Friday 23 January 2015

My Mother

Four years ago today, my mom died.

As the youngest child of Icelandic immigrants raised in rural British Columbia through the Thirties and Forties, she was resilient. She saw the privations of the Great Depression echo in her small farming community and saw the Second World War sweep her oldest brothers off to the Pacific Theatre. She lost her father at fourteen, and her mother at twenty-one. In a time when most women were homemakers, she worked in shops through her teens and by twenty, had completed college and taught her first elementary class. She would continue teaching for the next forty years. In an era when most women were married by nineteen, she didn't settle down until she found a man that she "couldn't push around." She was thirty. She didn't have children for almost another decade. And in all this, she saw nothing remarkable. Maybe because of her Icelandic roots, maybe due to her natural humility.

Mom was a true lady. Perhaps she was just a product of her era, but she never complained and I rarely heard her speak ill of anyone. Mom didn’t believe in raising her voice. She stood straight, dressed well, and had lovely handwriting. When she spoke she sounded straight out of a movie from the Fifties. I only once heard her drop the F-bomb in a heated argument- and when she did I dropped my glass of orange juice in shock. (She was prone to saying "oh, shit!" though, whenever she forgot something, which was a lot.) She was an avid reader, and by the age of three we knew that the best time to ask for and receive permission to do just about anything, or go just about anywhere was when she had her nose buried in a good novel.  She instilled a love of reading in her both her children, and now that I have my own kids, I understand – we book-addicts will say anything to get the kids to leave us alone long enough to finish the chapter.

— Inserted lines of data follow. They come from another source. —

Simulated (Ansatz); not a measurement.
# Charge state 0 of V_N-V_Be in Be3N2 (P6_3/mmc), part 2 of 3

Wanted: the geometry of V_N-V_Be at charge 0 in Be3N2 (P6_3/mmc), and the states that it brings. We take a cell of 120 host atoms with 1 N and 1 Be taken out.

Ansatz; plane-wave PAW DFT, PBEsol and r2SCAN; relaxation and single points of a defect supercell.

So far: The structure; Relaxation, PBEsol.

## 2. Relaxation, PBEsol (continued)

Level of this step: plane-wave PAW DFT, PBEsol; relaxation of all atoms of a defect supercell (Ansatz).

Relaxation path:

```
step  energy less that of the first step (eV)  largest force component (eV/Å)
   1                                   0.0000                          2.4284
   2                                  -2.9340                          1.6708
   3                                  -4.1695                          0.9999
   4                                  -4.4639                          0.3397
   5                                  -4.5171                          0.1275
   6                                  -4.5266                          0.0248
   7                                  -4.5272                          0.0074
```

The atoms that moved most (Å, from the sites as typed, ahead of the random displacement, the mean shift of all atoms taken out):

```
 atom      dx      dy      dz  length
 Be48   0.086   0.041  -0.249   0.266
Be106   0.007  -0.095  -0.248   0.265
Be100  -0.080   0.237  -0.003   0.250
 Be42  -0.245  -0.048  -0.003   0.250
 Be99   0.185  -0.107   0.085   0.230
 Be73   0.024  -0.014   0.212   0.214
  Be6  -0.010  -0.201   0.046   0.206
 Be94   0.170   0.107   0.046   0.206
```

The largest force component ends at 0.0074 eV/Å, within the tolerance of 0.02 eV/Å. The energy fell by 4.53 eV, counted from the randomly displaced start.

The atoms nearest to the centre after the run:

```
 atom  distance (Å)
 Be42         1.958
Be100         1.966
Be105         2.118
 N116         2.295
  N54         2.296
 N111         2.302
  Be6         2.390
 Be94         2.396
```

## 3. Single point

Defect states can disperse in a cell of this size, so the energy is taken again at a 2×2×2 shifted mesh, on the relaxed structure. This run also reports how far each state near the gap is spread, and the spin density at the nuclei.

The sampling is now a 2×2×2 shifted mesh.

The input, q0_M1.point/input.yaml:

She was stubborn, too, but arguing with Mom was like punching a pillow. She would listen calmly and attentively, then go do her own thing her own way regardless. The only time she could be swayed was when the argument was political or social in nature, and throughout her life I saw her let go of a lot of outdated notions about race and sexuality. One misconception that she held onto for a really long time was that all police everywhere were entirely good people, and she wasn't able to let that go until she herself was bullied into putting down her pregnant dog, which under provocation had snapped at a child. "I didn't think the police would ever be like that, be so threatening," she said to me. I remember giving her an incredulous look and telling her that I had known it since I was twelve. "I know," she responded a little sadly, "I guess you grew up faster than I did." She was sixty-seven.

Of course, no one is without her  faults. She was almost aggressively absent-minded and chronically late. She  forgot to pick us up from Girl Guides on more than one occasion, and only noticed when my father came home and asked where the kids were. We never panicked though, because we assumed she was just later than usual. Her parenting style can best be described as benign neglect – I don’t remember her ever helping me with my homework, or even checking that I’d done it at all.. She never asked to meet our friends’ parents. She often skipped our school events. Part of me thinks that as a primary school teacher, she was just exhausted by little kids by the time she got home to her own. But we never questioned that she loved us.

She drank too frequently, although she was never  drunk. In the long and quiet unscheduled days of retirement, it became clear that the two beer she’d always had when she arrived home in the evening was not a choice, but a need. She did eventually conquer it though, and her smoking habit as well.

She could tell a long rambling story about nothing for hours, and get snippy when we tried to get her to the point. She lived most of her life in a styrofoam bubble where nothing bad ever happened, and if it did, it had better have the good taste not to let itself be discussed in her hearing. I have slowly come to the realization that she found the experience of moving through a violent and unpredictable world to be profoundly upsetting.  She was about as far from sex-positive as one can possibly be, and the only time I ever heard her say anything on the subject was to say that she “tried it twice and didn’t like it.” I have one older sister.  (Which was fortunate, because I had a whole lot of bizarre notions about the birds and the bees that needed dispelling.)

What can I say? She had a lead foot on long drives, occasionally smacked me for sassiness, and gave advice like “Sometimes it’s easier to ask for forgiveness than permission.” She taught my nephew the phrase “ass over teakettle” and never forgot a birthday. She had the same three best friends since eighth grade until her death, and she could beat anybody’s ass at Scrabble or cribbage.

She was the best mother I could have had. Maybe she wasn’t perfect, but she was more than good enough. Being motherless is a particularly unmooring experience. I find I still need to ask her something almost daily. Who is that person in this old photo? Did I eat as slowly as Panda does? How much homework did we have in elementary school, and what grade did it start? And am I doing okay at the mothering thing?

Eventually you find a new normal, but it's never the normal you knew. And I guess it has to be this way, has always been that way. I'll be raising a glass of red to you tonight, Mom; I miss you.